ERA/FoEN demanded that the International Oil Companies take immediate action to restore the devastated environment in the Niger Delta to its pre-oil exploration state, before proceeding with their divestment plans.

The Executive Director of ERA/FoEN, Barrister Chima Williams who made this known during a virtual press briefing, alleged that the decision of the IOCs to divest their companies was not in good faith and interest of Nigerians.

When asked about the current status of the divestment by IOCs, Chima said despite reports in the press claiming some oil companies had left the country, “no oil multinational has totally divested its asset from Nigeria,” hinting that the divestment plans are being slowed down partly due to concerns raised by host communities over decades-old exploration impacts and the call for compensation to ameliorate the suffering of locals.

To ensure host communities are not short-changed with the IOCs’ divestment, the environmental activist urged the National Assembly to enact legislation that would outline step-by-step action to be taken by oil multinationals before selling off assets. He stated that the legislation should map out how “environmental remediation funds should be set up by both the divesting and investing entities” to address all concerns raised by oil-bearing communities.
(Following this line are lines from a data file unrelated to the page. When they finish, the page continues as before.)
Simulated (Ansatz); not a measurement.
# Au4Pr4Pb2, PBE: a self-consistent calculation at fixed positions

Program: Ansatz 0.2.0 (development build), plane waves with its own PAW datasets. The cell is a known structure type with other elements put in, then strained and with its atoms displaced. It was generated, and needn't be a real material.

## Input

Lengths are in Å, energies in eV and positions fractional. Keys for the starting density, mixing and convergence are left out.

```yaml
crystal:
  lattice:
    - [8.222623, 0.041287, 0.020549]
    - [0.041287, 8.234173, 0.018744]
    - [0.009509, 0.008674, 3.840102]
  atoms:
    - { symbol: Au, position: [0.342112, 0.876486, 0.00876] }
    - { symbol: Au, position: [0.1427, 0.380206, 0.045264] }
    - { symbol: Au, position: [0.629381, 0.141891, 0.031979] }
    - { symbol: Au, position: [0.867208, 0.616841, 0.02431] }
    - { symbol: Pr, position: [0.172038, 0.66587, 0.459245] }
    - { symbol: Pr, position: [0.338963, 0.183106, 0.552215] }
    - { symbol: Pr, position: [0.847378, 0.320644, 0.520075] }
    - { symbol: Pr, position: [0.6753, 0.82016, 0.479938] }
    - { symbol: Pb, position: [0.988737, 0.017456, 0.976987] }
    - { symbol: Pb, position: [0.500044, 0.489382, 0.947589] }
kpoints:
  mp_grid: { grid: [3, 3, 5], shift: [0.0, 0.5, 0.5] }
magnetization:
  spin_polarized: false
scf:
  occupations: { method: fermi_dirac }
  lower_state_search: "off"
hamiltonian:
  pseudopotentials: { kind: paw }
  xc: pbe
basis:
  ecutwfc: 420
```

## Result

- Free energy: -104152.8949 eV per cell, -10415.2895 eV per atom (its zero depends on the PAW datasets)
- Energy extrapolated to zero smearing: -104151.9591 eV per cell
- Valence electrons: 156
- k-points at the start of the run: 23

Williams observed that the ongoing divestment plans stem from the realisation by multinational companies that Nigerians are no longer tolerating their excesses following a slew of legal actions challenging the despoliation of the oil-rich region by the oil majors. He argued that the companies are divesting their assets to avoid scrutiny, claiming the real intention that IOCs have in mind is to “shift their activities from onshore to offshore exploration where they can operate covertly without being monitored by Nigerians.”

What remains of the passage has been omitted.